He soon extricated himself from his former allegiances, however, and the noble spirit of courage which he afterwards displayed has but few precedents in modern history. In order to portray to the reader the real picture of the seemingly insurpassable obstacles against which he fought, and the courage and idealism which he displayed, I have collected and translated his speeches and his important utterances since the beginning of the war and here present them in detail for the first time to American readers.

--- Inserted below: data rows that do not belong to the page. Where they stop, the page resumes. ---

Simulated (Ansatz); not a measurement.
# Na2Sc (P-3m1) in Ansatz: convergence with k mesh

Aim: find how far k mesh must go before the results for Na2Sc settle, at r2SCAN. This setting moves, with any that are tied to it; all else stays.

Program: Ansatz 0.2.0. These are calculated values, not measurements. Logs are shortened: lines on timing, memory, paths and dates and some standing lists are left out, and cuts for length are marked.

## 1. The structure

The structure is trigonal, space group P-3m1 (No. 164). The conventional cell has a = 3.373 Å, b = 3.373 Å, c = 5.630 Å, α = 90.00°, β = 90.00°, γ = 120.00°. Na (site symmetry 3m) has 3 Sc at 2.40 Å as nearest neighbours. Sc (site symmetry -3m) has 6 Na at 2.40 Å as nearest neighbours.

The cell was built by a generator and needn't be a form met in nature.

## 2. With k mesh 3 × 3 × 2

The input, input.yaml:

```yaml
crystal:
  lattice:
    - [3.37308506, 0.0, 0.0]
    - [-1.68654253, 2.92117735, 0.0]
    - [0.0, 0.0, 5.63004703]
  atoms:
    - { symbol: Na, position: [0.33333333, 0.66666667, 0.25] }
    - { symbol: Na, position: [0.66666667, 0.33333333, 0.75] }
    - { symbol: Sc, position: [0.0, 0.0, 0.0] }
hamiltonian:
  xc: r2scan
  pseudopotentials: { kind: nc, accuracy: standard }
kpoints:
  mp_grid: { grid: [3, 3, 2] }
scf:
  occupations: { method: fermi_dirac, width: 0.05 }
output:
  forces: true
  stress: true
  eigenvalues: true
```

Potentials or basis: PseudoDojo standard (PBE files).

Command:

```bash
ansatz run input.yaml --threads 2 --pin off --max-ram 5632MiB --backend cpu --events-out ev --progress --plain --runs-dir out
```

Liebknecht had many opportunities for making himself heard. He was a Deputy of the Reichstag from Potsdam-Osthavelland, an assemblyman to the Prussian Landtag from Berlin and Councilman to the Stadverordneten Versammlung of Berlin. Within and without these assemblies he used his pen and his voice alike. It was in the Prussian Assembly, where from the very begining he had four companions who shared his point of view, that he delivered his longer addresses.
His tactics in the Reichstag, where for some time he stood almost alone, were somewhat different. Here, instead of delivering speeches, he used the question with telling effect, as a means of bringing out the truth on his side and of showing the emptiness of his opponents' claims. The government resorted to every conceivable means to silence him, but without success. Failing, they called him to military service, and put him in the uniform of a German soldier. This act put a temporary end to his outside public addresses, but he could still deliver his scathing indictments in the Reichstag and in the Prussian Assembly.
On May 1, 1916, he appeared at a public gathering in Berlin in civilian dress, and delivered the speech which sent him to jail. Why did he deliver that May Day address? Why did he not continue to reach the public over the heads of the legislators from his seats in the two Parliaments? It is indeed possible that he thought that the moment for the Revolution had struck. For it is an address of revolution, and seemed calculated to bring about an uprising of the workers. Perhaps he was under the impression that his addresses and the terrible pressure outside Germany had sufficiently awakened the German people, and that they needed but a word to bring them into action. Whatever the reason, the speech was a magnificent one; it required a courage which only a Liebknecht possessed.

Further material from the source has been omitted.